The general public, including shareholders, is increasingly interested in executive pay details, particularly given the recent downturn in the economy. Suncor's compensation philosophy supports our long-term growth strategy by aligning executive compensation with shareholder interests.
Suncor's compensation programs are designed to pay for performance. Employees, including senior executives, are rewarded for achieving annual operating and financial goals, progress in executing our long-term growth strategy and delivering strong total shareholder return performance versus our peers.
The compensation mix places a significant portion of the executive's compensation at risk, taking into account individual, business unit and corporate performance. Compensation components (including base salary, annual incentive and mid- and long-term incentives) also encourage retention of key executives for leadership succession purposes.

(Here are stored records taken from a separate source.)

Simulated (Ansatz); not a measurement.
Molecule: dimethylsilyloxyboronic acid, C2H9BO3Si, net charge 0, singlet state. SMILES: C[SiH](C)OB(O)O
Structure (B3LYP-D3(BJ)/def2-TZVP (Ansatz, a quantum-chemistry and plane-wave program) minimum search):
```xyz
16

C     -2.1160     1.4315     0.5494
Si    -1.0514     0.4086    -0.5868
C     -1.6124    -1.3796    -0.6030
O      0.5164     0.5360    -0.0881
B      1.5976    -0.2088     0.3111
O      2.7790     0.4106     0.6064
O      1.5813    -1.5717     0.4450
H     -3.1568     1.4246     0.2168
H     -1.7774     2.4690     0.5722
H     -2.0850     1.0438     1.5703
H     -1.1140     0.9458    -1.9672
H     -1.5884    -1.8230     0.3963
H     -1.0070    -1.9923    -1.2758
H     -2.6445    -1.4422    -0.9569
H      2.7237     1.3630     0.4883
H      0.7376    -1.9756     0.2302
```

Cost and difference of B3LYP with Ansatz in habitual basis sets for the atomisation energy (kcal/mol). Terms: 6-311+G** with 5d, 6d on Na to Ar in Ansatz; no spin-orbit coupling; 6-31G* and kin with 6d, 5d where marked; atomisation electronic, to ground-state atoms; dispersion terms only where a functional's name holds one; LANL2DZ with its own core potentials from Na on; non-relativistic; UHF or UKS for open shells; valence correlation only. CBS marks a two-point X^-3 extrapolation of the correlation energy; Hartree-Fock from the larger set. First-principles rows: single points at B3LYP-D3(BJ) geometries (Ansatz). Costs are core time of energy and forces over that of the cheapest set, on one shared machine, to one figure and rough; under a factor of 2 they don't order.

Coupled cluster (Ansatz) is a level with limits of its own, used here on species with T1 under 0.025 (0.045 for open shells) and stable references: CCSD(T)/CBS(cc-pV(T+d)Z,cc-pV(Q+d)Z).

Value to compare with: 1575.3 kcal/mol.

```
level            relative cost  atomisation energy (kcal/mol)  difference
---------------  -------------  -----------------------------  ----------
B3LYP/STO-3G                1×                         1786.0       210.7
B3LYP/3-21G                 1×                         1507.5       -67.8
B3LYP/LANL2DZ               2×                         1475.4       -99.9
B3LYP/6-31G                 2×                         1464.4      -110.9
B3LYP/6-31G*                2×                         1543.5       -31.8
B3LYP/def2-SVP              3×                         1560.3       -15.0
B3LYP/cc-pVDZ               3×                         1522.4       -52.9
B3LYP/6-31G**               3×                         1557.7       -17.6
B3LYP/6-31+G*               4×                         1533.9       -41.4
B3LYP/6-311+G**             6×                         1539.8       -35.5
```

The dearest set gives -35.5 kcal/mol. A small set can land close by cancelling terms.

Suncor's Board of Directors regularly assesses our compensation practices to ensure they are competitive, take into account external market trends and support the company's long-term growth strategies. In 2009, economic and market conditions prompted changes to Suncor's compensation program. Discretionary salary increases have been frozen for all employees. Plans are in place to review this measure when market conditions improve.
Suncor has also reduced total compensation levels for executives and senior managers from 2008 levels. In 2009, option grants have been held at 2008 target levels. Performance Share Units (PSUs), introduced in 2004, pay out if and when Suncor's performance—measured against our peers—meets a certain threshold. PSU grants continue to reflect one-half of the overall economic value of the long-term incentive package.